I like how OpenCL part is implemented. It's conditionally compiled code, and so it does not affect performance of the standard case. But I don't like that in CPU version there are extra conditions inside the innermost loops. And the extra registers needed to hold the pixel grid coordinates. In subsequent versions of OpenCV we would like to optimize remap further, not to slow it down. We want to keep it clean, we want to avoid any unnecessary overhead.

Here is the proposed solution. If "relative" flag is set, a tile of map(s) should be copied to a temporary buffer (probably stack-allocated buffer) and augmented there prior to calling the remap kernels instead of doing it in the remap kernels themselves. Since the offsets for x and y are integers, such method is compatible with both floating-point and the fixed-point representations of the maps.

opencv-alalek · 2024-02-09T02:13:28Z

But I don't like that in CPU version there are extra conditions inside the innermost loops

There is no such problem because there is template<bool isRelative> in the most critical paths.

to optimize remap further, not to slow it down

Just need to provide performance report for such modifications.
All PRs which provides optimization or modification of implementation should have that report.

chacha21 · 2024-02-09T06:40:38Z

But I don't like that in CPU version there are extra conditions inside the innermost loops

There is no such problem because there is template<bool isRelative> in the most critical paths.

Exactly, my first commit on this PR was a local bool isRelative and I switched to template version after to keep performance.
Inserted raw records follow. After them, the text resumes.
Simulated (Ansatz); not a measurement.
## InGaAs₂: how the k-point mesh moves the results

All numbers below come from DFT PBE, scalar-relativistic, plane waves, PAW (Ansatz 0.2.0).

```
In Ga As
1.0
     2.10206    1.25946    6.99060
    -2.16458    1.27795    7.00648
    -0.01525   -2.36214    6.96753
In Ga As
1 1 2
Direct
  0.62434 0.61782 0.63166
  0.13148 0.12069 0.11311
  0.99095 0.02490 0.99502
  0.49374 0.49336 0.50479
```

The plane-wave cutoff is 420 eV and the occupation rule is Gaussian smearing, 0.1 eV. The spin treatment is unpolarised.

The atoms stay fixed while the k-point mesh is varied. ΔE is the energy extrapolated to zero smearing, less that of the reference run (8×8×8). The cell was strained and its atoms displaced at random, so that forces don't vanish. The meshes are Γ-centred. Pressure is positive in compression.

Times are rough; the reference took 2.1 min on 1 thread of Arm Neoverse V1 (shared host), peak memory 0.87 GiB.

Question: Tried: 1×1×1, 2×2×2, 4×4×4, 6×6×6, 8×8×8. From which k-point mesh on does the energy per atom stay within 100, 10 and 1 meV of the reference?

to optimize remap further, not to slow it down

Just need to provide performance report for such modifications. All PRs which provides optimization or modification of implementation should have that report.

I will try to run the test and report ASAP (not familiar at all with the procedure)

vpisarev · 2024-02-09T12:39:57Z

@chacha21, yes, I'm probably wrong about performance - I still see some unconditional things like vector registers holding the pixel coordinates. Maybe compiler will optimize it out, but maybe not. Besides, it basically duplicates all the remap kernels for such a very rarely used feature. I'd still suggest to do it externally by copying each tile of maps into a temporary buffer and augmenting it there. The kernels then will stay unchanged.

vpisarev

please, do mapx & mapy augmentation as a separate preprocessing step (probably, tile-by-tile, to achieve cache and thread locality), not inside interpolation kernels

chacha21 · 2024-02-10T17:52:57Z

@vpisarev
I understand, but I am not sure that tiling maps to create "augmented" copies will be better.
As far as I understand, the best place would be in an alternative RemapInvoker (perhaps a template<bool isRelative> RemapInvoker) to get rid of the template of the remap kernels.
So the tiling would occur in the virtual void RemapInvoker::operator(), something like that :

Actual :

        int x, y, x1, y1;
        const int buf_size = 1 << 14;
        int brows0 = std::min(128, dst->rows), map_depth = m1->depth();
        int bcols0 = std::min(buf_size/brows0, dst->cols);
        brows0 = std::min(buf_size/bcols0, dst->rows);
        Mat _bufxy(brows0, bcols0, CV_16SC2), _bufa;
        if( !nnfunc )
            _bufa.create(brows0, bcols0, CV_16UC1);

modified :

        int x, y, x1, y1;
        const int buf_size = 1 << 14;
        int brows0 = std::min(128, dst->rows), map_depth = m1->depth();
        int bcols0 = std::min(buf_size/brows0, dst->cols);
        brows0 = std::min(buf_size/bcols0, dst->rows);
        Mat m1AugmentedTile(brows0 , bcols0, m1->type());
        Mat m2AugmentedTile(m2->empty() ? 0 : brows0 , m2->empty() ? 0 : bcols0, m2->type());
        fillByAddingRelativeOffset(m1AugmentedTile, m1);
        fillByAddingRelativeOffset(m2AugmentedTile, m2);
        //then in the code below, use m1AugmentedTile and m2AugmentedTile instead of m1, m2
        Mat _bufxy(brows0, bcols0, CV_16SC2), _bufa;
        if( !nnfunc )
            _bufa.create(brows0, bcols0, CV_16UC1);

As the first step, I just tried to observe the overhead of the allocation of m1AugmentedTile and m2AugmentedTile, with their content copied from m1 and m2 without modification.
brows0 x bcols0 seems a little large for an AutoBuffer, so I relied on a Mat.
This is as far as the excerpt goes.